Modern graphics hardware can composite multiple buffers at scan-out time (which does not consume extra memory bandwidth), but it's not clear to me whether anyone besides perhaps DWM uses that.
Multiple means about 4 (that's the number for Skylake & Kabylake gen Intel), and one of them is cursor plane. There might be also misc limitation regarding overlaps, so it might not be generally usable. Android in the earlier years used it for the notification area, as it basically split the screen vertically when the notification shade was moved.
Additionally, these buffers can be scaled at scan-out time. So what it is used for is emulating lower resolutions for Xrandr clients under XWayland (Wayland doesn't allow to switch resolutions to random apps).
Under MacOS, scaling at scan-out time is used for fractionally scaling of the entire framebuffer without using GPU.
I was under the impression that it was mostly the mobile GPUs that supported blending a large number of planes at scanout time. I've written software for random ARM SoCs where there were a dozen planes or so that you had to program the ordering and bounds of. The first was typically the default framebuffer, another was the cursor, two were the outputs of the hardware video decoders, and the rest were up to the application developer to use.

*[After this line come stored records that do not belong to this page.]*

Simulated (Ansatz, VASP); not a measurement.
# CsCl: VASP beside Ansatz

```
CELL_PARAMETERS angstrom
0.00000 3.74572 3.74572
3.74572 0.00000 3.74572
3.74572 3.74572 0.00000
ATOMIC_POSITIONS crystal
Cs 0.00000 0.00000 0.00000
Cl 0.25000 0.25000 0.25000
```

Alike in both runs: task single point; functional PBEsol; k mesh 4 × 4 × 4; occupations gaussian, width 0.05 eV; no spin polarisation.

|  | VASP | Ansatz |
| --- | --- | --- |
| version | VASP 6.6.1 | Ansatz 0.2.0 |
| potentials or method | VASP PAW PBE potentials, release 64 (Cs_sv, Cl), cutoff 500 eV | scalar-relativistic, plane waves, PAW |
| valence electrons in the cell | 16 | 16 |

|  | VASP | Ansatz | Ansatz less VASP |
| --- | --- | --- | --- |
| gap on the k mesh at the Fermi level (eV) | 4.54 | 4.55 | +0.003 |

The big desktop GPUs seem to only have the standard framebuffer, a cursor plane, and a small number (<= 2) of overlay planes. It seems that the general consensus is that they tend to have such a ridiculous amount of horsepower that rendering everything into an output buffer and displaying that won't even kick the GPU out of its idle power state.
That being said, I had a few hours of fun hacking glxgears and glmark2 to render into the cursor plane on Wayland.